The Fourteen Years War - 1993 - Volume III
I did call him. I went to see him and explained everything. I cried and I figured he and my mother had had quite the pow-wow on the phone and he had had time to deal with it before I talked to him about it. He was the first man to touch me sexually after that happened. He did all the right things.
Two things stand out in my mind. The first was when he ran his hand up my naked back and he stopped and drew a breath. I’m not sure if was my vertebrae sticking out or the fact my skin had broken out terribly along my shoulders, which is very unusual for me.

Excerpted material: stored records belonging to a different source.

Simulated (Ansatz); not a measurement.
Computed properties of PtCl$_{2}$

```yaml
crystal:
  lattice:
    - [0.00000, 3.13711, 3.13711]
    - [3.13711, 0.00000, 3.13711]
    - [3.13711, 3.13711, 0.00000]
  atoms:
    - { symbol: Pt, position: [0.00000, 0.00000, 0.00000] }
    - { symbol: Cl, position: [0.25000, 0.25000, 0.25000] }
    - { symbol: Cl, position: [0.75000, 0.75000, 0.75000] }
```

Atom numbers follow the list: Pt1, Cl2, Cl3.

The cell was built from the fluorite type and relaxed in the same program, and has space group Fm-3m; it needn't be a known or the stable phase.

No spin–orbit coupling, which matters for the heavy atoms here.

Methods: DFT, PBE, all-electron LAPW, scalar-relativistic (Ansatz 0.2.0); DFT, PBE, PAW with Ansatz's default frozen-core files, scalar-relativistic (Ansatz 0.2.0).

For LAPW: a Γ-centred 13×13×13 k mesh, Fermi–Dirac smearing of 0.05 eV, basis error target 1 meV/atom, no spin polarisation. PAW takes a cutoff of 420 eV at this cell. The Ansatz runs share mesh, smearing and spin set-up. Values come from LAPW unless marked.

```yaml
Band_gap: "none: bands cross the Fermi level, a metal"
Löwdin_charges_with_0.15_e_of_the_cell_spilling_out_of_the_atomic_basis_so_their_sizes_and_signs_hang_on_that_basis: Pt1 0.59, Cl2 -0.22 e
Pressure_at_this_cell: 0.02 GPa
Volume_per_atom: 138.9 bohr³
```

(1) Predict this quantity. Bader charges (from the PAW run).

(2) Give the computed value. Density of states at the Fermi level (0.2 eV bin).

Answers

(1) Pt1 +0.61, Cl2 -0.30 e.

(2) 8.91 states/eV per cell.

Regardless, I knew it was either of those which drew him up short and, as I said, I was very sensitive about the weight I had lost and how I looked, so I stopped short too. Wow, this is one of those tough things that hurts, in a way, to remember. I wanted to crawl away in a hole. I did. I was ashamed and scared that he was going to reject me.
If I remember correctly, I was sprawled out on top of him, it’s dark, but I knew my eyes were closed, my head was hanging, and he brought my forehead to his lips and enveloped me in his arms. On occasion, he still kisses my forehead, and it’s the same rush of love and acceptance every time.
The second thing was after we fell asleep. AZ has a king size bed not just because he’s tall but also because he flops like a fish out of water, not to mention, he’s a very light sleeper. The noise of the answering machine kicking on, in a closed drawer, under a wadded up t-shirt could still wake him. Having slept with him before, I knew this, so I perched on the edge of the bed allowing him the maximum room to flop.
But I had a dream. Must have not been a very good one because he told me later I was moaning and twitching, all guaranteed to keep him awake. All I remember is trying to get out of the dream. You know where you’re trying really hard to wake up and it’s like you’re swimming up from the depths? That kind. The scary, chest crushing kind. I felt like I was literally clawing my way out of something. Then I sat straight up in the bed. I tired, disoriented, and scared. AZ sat up too, wrapped his arms around me, and laid me back down, still in his arms, still holding me tight, soothing me. All the right things.
Who knew life would step in and clobber us?
The fall of 1993, saw me back in college, taking more advanced classes where I met a member of the police department which Jeff worked for. My instructor was the chief of the detective bureau and was a member of the FOP. He invited to me to participate in the annual Haunted Trail held at a local park.
I was still a bit leery but since it meant possible brown-nosing points, I gamely signed on. I was some kind of screaming witch and the Lieutenant said, "Hey Nanner, scream for Jeff here." And I did. That was mine and Jeff’s first meeting. Nothing Earth shattering, no sidelong glances, not another word spoken between us.
Things get a bit fuzzy toward the end of 1993, but I know this was around this time that a woman named Julie came into Steve’s life. Between Julie and Jeff, AZ and I would find ourselves at impasse after impasse in 1994. That story is one of the most incredible I’ve ever heard or been a pseudo party to. (Lex filled in many missing blanks in this story, so you will get the full story, not just the half-assed one that I did for so many years.)
Our year had started out with two people getting to know each other better and asking questions, blue bras, ice cubes, and that yellow dress he loved to take off of me. It ended with Julie having a direct influence on my relationship with AZ and therefore, later with Jeff and we began a steady decline into 1994.